Mentoring programme helps tackle substance misuse

Counselling sessionCRI has worked closely with East Sussex County Council’s Safer Communities Team and Brighton & Hove DAAT to develop a new peer mentoring programme. Volunteer mentors are supporting “recovering” drug-users through the challenges they face whilst accessing treatment.

Mentors complete a thorough 12-week accredited training course which equips them with the knowledge and skills to support their clients. Through one to one weekly sessions they offer information and advice about existing services, provide a listening ear, and can empathise with the difficulties being faced by clients. Both parties set targets which will help the mentee to achieve their overall goal. The positive role model they provide also inspires mentees, instilling the confidence that they too can achieve successful re-integration into society in much the same way as their mentor.

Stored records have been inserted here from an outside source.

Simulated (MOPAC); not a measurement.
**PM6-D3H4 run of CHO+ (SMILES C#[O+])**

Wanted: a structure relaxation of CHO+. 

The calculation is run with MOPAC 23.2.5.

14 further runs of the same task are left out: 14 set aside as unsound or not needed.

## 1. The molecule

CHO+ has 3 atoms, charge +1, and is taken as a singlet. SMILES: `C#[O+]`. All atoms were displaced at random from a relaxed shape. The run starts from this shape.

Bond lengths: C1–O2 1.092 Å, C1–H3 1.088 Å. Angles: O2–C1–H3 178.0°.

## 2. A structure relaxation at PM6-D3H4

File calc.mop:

David, an ex service user, has just been matched with his first client. “When I first left treatment I really needed some support and structure in my life. I felt that I learned best from people who were a bit further along in their recovery. I really needed someone to come and tell me what was out there, what I could do.” Importantly David feels that becoming a mentor has enabled him to give something back to the service that supported him through his difficult times.

As people who have grappled with and overcome a drug addiction, mentors can offer clients something that a worker cannot provide. “I understand and know how hard addiction is,” says David. “It took me twelve times to finally achieve abstinence,” he says, “but we give them [mentees] encouragement by reminding them how far they have come - what they have already achieved, which can raise their confidence.”

Joe became a mentor after twenty years of addiction. “With the support of Eastbourne drug services I finally broke free and the relief that I felt was so overwhelming that I really wanted to help others to break free,” he said. “By becoming a mentor I knew I would be able to do that.”

Joe remembers that during his days of trying to overcome addiction he saw service providers as a hindrance. His ability to see things from the point of view of a user and a service provider enables him to help his clients with this misconception. “It is important for users to see service providers for what they are, that they are there to help and that these are generous people who have dedicated their whole life to helping others,” he says.

The mentoring programme has helped Joe and David to make the cross over from service user to service provider. They both now hope to pursue a career in support services. The training they completed to become a mentor has enabled them to enrol for the City and Guilds Community Justice Progression Award, which will aid them in becoming substance misuse workers.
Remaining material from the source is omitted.